Fitch Ratings announced Thursday it has downgraded the Commonwealth of Puerto Rico’s general obligation and related debt ratings to ‘B’ from ‘BB-‘ and placed them on Rating Watch Negative.
With the action, Fitch downgraded $13 billion in Commonwealth GO bonds, to ‘B’ from ‘BB-‘; $6.7 billion in Puerto Rico Sales Tax Financing Corporation (known as COFINA for its initials in Spanish) senior lien sales tax revenue bonds; and $8.5 billion in COFINA first subordinate lien sales tax revenue bonds, downgraded to ‘B’ from ‘BB-‘
Fitch’s action on the GO rating results in a downgrade of the Puerto Rico Aqueduct and Sewer Authority senior lien revenue bonds to ‘B’ from ‘B+’ and maintained on Negative Watch. However, it does not affect its ratings on debt of the Puerto Rico Electric Power Authority, rated ‘CC’.
“The downgrade and Negative Watch reflect elevated concerns regarding both the ability of the Commonwealth to execute a financing to bolster the liquidity cushion of the Government Development Bank, and thereby that of the Commonwealth, and the willingness to pay on the part of the legislature,” Fitch said.

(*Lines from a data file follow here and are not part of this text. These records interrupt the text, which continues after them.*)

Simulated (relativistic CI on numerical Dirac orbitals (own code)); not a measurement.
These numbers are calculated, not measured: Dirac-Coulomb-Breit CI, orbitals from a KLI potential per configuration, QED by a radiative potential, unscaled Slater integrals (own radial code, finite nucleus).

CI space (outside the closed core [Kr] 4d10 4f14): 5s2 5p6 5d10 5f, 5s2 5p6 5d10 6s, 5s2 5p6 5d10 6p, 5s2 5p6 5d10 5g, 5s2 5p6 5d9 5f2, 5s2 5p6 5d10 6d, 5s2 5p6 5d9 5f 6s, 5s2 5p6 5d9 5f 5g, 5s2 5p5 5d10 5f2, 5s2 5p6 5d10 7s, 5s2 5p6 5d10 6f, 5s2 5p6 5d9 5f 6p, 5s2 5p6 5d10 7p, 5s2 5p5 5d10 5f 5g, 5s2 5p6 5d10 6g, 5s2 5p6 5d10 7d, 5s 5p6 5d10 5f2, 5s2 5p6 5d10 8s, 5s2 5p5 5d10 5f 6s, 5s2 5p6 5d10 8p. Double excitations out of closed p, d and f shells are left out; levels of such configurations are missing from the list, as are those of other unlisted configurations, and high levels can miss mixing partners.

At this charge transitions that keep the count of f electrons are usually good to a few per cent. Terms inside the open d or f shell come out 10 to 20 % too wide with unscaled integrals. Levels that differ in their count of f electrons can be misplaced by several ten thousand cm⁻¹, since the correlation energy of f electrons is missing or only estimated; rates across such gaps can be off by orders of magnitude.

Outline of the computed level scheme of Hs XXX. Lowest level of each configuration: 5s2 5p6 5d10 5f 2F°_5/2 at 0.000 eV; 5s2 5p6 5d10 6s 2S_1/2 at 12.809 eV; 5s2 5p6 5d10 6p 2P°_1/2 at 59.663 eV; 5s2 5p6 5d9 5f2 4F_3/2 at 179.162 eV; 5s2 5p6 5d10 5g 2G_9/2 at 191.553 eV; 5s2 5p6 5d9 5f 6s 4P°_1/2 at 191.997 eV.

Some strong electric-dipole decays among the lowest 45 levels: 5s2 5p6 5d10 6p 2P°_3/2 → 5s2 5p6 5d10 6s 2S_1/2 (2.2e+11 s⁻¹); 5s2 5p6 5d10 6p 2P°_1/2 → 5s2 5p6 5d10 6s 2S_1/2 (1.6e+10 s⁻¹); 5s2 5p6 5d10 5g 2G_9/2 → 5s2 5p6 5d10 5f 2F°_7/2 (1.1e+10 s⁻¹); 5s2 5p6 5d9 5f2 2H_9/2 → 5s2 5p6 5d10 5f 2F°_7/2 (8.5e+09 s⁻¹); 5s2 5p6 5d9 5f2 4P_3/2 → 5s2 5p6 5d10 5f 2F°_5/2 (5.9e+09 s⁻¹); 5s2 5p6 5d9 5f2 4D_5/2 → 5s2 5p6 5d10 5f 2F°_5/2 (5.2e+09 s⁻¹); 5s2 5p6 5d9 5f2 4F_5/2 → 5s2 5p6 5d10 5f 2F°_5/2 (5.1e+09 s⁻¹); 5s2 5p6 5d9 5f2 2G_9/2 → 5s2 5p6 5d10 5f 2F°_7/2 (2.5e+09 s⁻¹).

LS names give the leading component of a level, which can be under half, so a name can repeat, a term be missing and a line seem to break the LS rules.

“These issues are clearly related, as Fitch believes that recent statements and actions by the legislature that would result in an abrogation of the Commonwealth’s commitments to general government bondholders have increased the challenges to a successful Puerto Rico Infrastructure Finance Authority financing and, at a minimum, are likely to result in an increase in already elevated borrowing costs,” the agency further noted.
In its assessment, Fitch said the risk of the government failing to execute a financing to bolster liquidity in the near term has increased in recent months.
“The financing was delayed due to challenges in securing workable legislative authorization. More recently there has been mounting concern about the legislature’s support of general government bondholder security; there are now two different proposals in the legislature that would materially negatively affect bondholder interests,” it said.
On Thursday, lawmakers took exception to Fitch’s comments, with Senate President Eduardo Bhatia saying, “Fitch has to do what it believes and the legislature has done and will do what it has to do for the good of the people of Puerto Rico and its finances.”
“I think it’s malpractice to reach speculative conclusions without having made a serious analysis of legislation under evaluation,” he said. “Today, all approved legislative measures and those under consideration in the Senate are responsible with with the island and with creditors. The Senate will do what it must do and will do what is right for Puerto Rico.”
Meanwhile, Popular Democratic Party Reps. Manuel Natal, Luis Raul Torres and Luis Vega-Ramos issued a joint statement saying that two weeks ago, they had submitted a proposal to consult a possible amendment to the Puerto Rico Constitution to pave the way for establishing mechanisms to be able to renegotiate all or part of the current public debt.
They blasted Fitch by saying its “censorship” of the democratic debate to seek alternatives is “unprecedented and unacceptable.”
“The democratic discussion about Puerto Rico’s general well-being cannot be subjected to promises of more favorable treatment by credit ratings agencies,” the lawmakers said.
The trio also said Fitch contradicted itself in its report, because by downgrading the credit they concluded that Puerto Rico is capable of continuing to pay its public debt without restructuring. However, the agency also concluded that without additional liquidity from the GDB, there is no capacity to make those payments.
“The reality is that we have taken a series of measures to address Puerto Rico’s fiscal situation, and what remains to be resolved is the realistic management of public debt,” the lawmakers said. “That discussion, if it is serious, is good for us debtors, but is also good for creditors who will be able to have certainty in a reasonable repayment structure.”
Minority House Speaker Jennifer González, of the opposing New Progressive Party, said the new credit downgrade “reaffirms market distrust in the current administration.”
“Fitch once again downgraded our bonds, which were already below junk status. The report clearly states the lack of will to meet obligations, especially in the Legislature, making direct reference to what the PDP proposes of amending the Constitution to not pay bondholders, which would further affect the little credibility this administration has left in the markets.”